Trinity Sunday marks the beginning of a long season of “ordinary time” in the church. The Lectionary marks the next set of Sundays between Trinity and Advent as “Sundays after Pentecost.” They could as easily be marked as “Sundays after Trinity,” which might, in fact, keep the Trinity in our minds.
There are all kinds of ways to talk about God, all kinds of images of God. Throughout the Bible, God is envisioned as rock, as sheltering shade, as warrior, as judge, as creator, as pillar of cloud and pillar of fire, to name just a few. God calls the worlds into being with a word, speaks to Moses in a burning bush, and calls to Elijah in a still, small voice. There are many more pictures of God, each one expressing a little bit, a fragmentary glimpse into who and what God is.
There is one way of talking about God, one name of God, though, that somehow, even through it seems at to be mostly an impenetrable mystery, expresses the totality of God. That name of God is Father, Son and Holy Spirit.
Father, Son, and Holy Spirit is a way the church learned to express who God is. The formulation appears only once in the Bible – when, at the end of the gospel of Matthew, Jesus tells to the disciples to make disciples of all nations, baptizing them in the name of the Father and of the Son and of the Holy Spirit. This is the only instance in which the Trinitarian formula is used in the gospels; and there is substantial scholarly agreement that this is actually not the words of Jesus, but of the early church as it struggled to deal with who Jesus was.
It was a problem which was to exercise the Church for over three hundred years. And those three hundred years might well be termed the Age of Heresy. For in the struggle to understand how God could be three distinct and separate “persons” yet still one complete being, a great many unorthodox beliefs arose, beliefs which became known as “heresies”.
There were those who decided Jesus wasn’t really human, but was God in disguise (Docetists). For them, Jesus didn’t really have a real solid body or suffer on the cross, because God, the Almighty, the Creator, couldn’t possibly suffer like any ordinary human being. Then there were those who believed Jesus’ sufferings and crucifixion were necessary for salvation, but thought Jesus didn’t really die, but only appeared to die (Marcionites). They believed, therefore, there was no resurrection of the body. Another group believed God existed in different modes (Modalists). Sometimes he would be in the Son mode as Jesus, sometimes in the Spirit mode, sometimes in the Father mode. But he couldn’t therefore be all three at the same time. And there were those who believed that only the Father was really God. Jesus was created by God, but didn’t share either God’s divine nature, or his essence, his Spirit (Arians). So Jesus was a bit like Superman, but wasn’t actually God. Yet another lot believed Jesus had a divine nature as well as a human nature, but that the two natures were completely separate (Nestorians). Sometimes Jesus would be acting in divine mode, at other times he’d be in human mode.

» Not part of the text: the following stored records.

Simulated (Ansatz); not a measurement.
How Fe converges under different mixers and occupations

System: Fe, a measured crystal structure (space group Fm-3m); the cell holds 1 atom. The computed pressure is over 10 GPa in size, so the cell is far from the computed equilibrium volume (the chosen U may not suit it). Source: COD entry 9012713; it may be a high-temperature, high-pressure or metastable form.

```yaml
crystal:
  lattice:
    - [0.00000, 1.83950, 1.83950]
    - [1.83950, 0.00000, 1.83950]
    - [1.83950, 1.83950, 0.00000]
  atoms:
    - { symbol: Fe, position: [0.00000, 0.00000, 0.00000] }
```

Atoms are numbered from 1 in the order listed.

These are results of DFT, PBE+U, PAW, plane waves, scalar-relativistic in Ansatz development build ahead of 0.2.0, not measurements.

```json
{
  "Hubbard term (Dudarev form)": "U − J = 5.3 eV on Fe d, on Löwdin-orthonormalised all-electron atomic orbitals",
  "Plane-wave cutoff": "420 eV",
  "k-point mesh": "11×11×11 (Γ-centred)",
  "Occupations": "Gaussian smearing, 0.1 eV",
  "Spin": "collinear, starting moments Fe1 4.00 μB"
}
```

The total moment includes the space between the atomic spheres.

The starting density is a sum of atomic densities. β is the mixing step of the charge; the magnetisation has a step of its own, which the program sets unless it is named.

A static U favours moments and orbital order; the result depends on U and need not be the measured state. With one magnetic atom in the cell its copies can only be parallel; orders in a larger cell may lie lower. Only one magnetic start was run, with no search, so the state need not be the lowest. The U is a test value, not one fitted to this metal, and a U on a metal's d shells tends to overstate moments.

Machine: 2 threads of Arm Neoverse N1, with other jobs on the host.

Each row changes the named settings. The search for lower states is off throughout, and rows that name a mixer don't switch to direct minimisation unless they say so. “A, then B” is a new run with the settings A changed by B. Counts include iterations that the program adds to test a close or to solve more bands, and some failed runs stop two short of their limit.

There were all shades of opinion in between. At one time one idea caught on, at another a completely different idea. There were huge splits in the Church. Massive quarrels and dissension raged. The arguments became such a scandal in the Church, in this body of Christians supposed to love each other, that all the bishops finally got together in the year 325 at the great council of Nicea. At this council, a statement of belief was agreed and signed by all but two of the bishops. And so the Nicene creed was born.
After Nicea, Saint Athanasius continued to struggle against the Arians, those who believed that the Son and the Spirit were less important than the Father. The Athanasian creed is the one that stands as our Affirmation of Faith today. It is one of the most complete statements of Trinitarian thought that exists. It was probably composed after his death, but it bears his stamp. As you read it, note the repetitions. Each characteristic of God is given equally to Father, Son, and Spirit. Over and over again. All are uncreated, infinite, eternal. Each is individual, yet all are so intimately related that they are truly one.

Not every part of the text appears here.